Low-Income Mothers Want to Be Involved in Their Children’s Education but Face Structural Barriers
- Low-Income Mothers Want to Be Involved in Their Children’s Education but Face Structural Barriers
Stephanie Lechuga-Peña, Daniel Brisson
The Qualitative Report
- Publication Date:
When parents are involved in their child’s education—whether they help with homework or engage with teachers—their children are more likely to perform well academically, be well behaved, and build social skills. This parental engagement is critical for families who live in public housing, whose children must overcome underresourced and underperforming schools in their pursuit of academic success. But structural barriers often prevent low-income parents from having the time and resources to get involved with their children’s schools. Research shows that nontraditional work hours, lack of transportation and child care, and language and cultural barriers can prevent low-income parents from being involved at their children’s schools, especially when schools do not factor these considerations into the timing and structure of their parental engagements. Schools often misinterpret the resulting lack of parent involvement as a lack of interest in their child’s education. To help illuminate these barriers and elevate the voices of parents working to overcome them, this qualitative study explored the school-based barriers to parent involvement experienced by nine low-income mothers living in public housing.
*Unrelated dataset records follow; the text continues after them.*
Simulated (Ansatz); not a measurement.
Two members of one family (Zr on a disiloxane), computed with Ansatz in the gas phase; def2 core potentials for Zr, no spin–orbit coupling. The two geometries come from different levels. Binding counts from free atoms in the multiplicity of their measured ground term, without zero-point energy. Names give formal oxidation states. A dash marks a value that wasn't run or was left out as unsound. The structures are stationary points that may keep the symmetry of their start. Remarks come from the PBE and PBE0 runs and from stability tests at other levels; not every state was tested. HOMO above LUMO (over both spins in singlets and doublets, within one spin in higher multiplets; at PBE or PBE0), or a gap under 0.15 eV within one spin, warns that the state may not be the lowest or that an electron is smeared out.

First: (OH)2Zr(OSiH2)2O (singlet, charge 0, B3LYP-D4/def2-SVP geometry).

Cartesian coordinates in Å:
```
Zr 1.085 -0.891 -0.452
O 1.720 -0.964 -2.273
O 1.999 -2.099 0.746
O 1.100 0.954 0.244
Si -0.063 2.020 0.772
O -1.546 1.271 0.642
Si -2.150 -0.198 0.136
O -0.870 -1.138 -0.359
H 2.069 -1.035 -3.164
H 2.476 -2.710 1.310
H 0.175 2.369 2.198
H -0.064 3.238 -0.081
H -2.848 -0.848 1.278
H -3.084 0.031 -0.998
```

The researchers interviewed nine mothers participating in the Your Family, Your Neighborhood intervention. Each mother had two or more children, received a housing subsidy, and lived in a housing development when the study took place. Four participants identified as Latina, three identified as Black, and two identified as African. Seven of the participants were born in the United States, one was born in Rwanda, and one was born in Central Africa. Eight interviews were conducted in English, and one interview was conducted in French with a translator. Researchers coded the responses and identified emerging themes. Though the study may not be generalizable because of its small size, the participants’ insights provide a better understanding of the barriers many low-income parents face and help fill the knowledge gap about the school engagement experiences of mothers living in public housing.
- Low-income mothers want to be involved with their children’s education and want to support them in their school-based activities.
- Cultural differences within schools created barriers for engagement. Although parent involvement in the United States is a cultural expectation, other cultures don’t hold the same view. A few of the mothers reflected on this difference, noting they felt responsible for their children’s education when they were at home and that the school was responsible for their education when they were at school.
- Language was a barrier to engagement. One of the mother’s first language was not English, making it difficult to communicate with the school or assist with her child’s schoolwork.
- Several mothers shared that both they and their children had experienced undertones of racism from staff, teachers, and other parents at school that made them feel unwelcome. One mother noted examples of teachers and members of the parent-teacher association being less friendly and looking down on parents of color, especially those who did not have the time to volunteer or attend meetings.
- During the interviews, many of the mothers shared how the responsibilities of being a single parent and/or the primary caregiver for their children made it challenging to be involved at school. They shared that although they loved their children, they could not provide adequate attention to all of them at the same time and often had to make difficult trade-offs, such as choosing one child’s field trip over another’s or buying groceries for the whole family over attending a school meeting.
- To help overcome barriers to involvement, schools can develop new ways to engage and support low-income parents. Possible strategies include providing translators and child care for parents when they come to school, providing cultural sensitivity training for school staff, and asking parents how they can improve parent involvement at schools.